For five centuries, before the end of the Second World War, the West had been expanding – its missionaries, its pilgrims, its soldiers, its explorers pouring from its shores to cross oceans, settle new continents, build vast empires extending out across the globe. But in 1945, for the first time since the age of Columbus, it was contracting. Europe was in ruins. Half of it lived behind an Iron Curtain, and the rest looked like it would soon follow. The great Western empires had entered into terminal decline, accelerated by godless communist revolutions and by anti-colonial uprisings that would transform the world and drape the red hammer and sickle across vast swaths of the map in the years to come.

Rubio’s general historical orientation is correct. European colonialism was inascendency roughly from 1492 – the opening of the Americas to conquest and enslavement – until the mid-twentieth century. Then, after the defeat of fascism in the World Anti-Fascist War, led by the Soviet Union and fought at immense cost in China, European colonialism was pushed aside by the rapid rise of both communist and national liberation movements, with the communists in Vietnam (1945), China (1949), and Cuba (1959) prevailing against all odds to inaugurate communist experiments in poorer nations.

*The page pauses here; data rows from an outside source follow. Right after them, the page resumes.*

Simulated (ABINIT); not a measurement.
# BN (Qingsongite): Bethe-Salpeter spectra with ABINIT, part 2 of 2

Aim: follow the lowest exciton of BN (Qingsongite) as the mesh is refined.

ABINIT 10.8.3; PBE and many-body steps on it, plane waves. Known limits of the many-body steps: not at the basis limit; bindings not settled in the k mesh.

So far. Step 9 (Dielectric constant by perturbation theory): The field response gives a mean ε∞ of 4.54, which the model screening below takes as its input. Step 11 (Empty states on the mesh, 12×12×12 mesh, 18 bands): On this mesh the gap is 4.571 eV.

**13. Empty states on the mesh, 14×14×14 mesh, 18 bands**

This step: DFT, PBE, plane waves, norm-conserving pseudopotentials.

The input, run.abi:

María Magdalena Campos-Pons (Cuba), De las dos aguas (Of the Two Waters), 2007.

Rubio was born in Miami, Florida. His parents left Cuba in 1956, around three years before the Cuban Revolution. In his speech, Rubio makes it clear that he sees himself entirely as an heir to Christian Europe, with nothing of the rich culture of his parents’ Cuba – a culture built on the heritages of Africa, Asia, and the Indigenous peoples of the Americas as much as on those of Asturian, Galician, and Catalan migrants from the Iberian Peninsula. The Cuban Revolution gradually sought to dismantle the old racist hierarchies of plantation society and build a society of equal Cuban citizens. This is the kind of decolonisation that Rubio abhors.

During the era of decolonisation and socialism, Rubio said, ‘many came to believe that the West’s age of dominance had come to an end and that our future was destined to be a faint and feeble echo of our past’. But the leaders of the Atlantic world did not buckle. ‘Our predecessors recognised that decline was a choice, and it was a choice they refused to make’.

Ihosvanny Cisneros (Angola), Riots and Rage, 2011.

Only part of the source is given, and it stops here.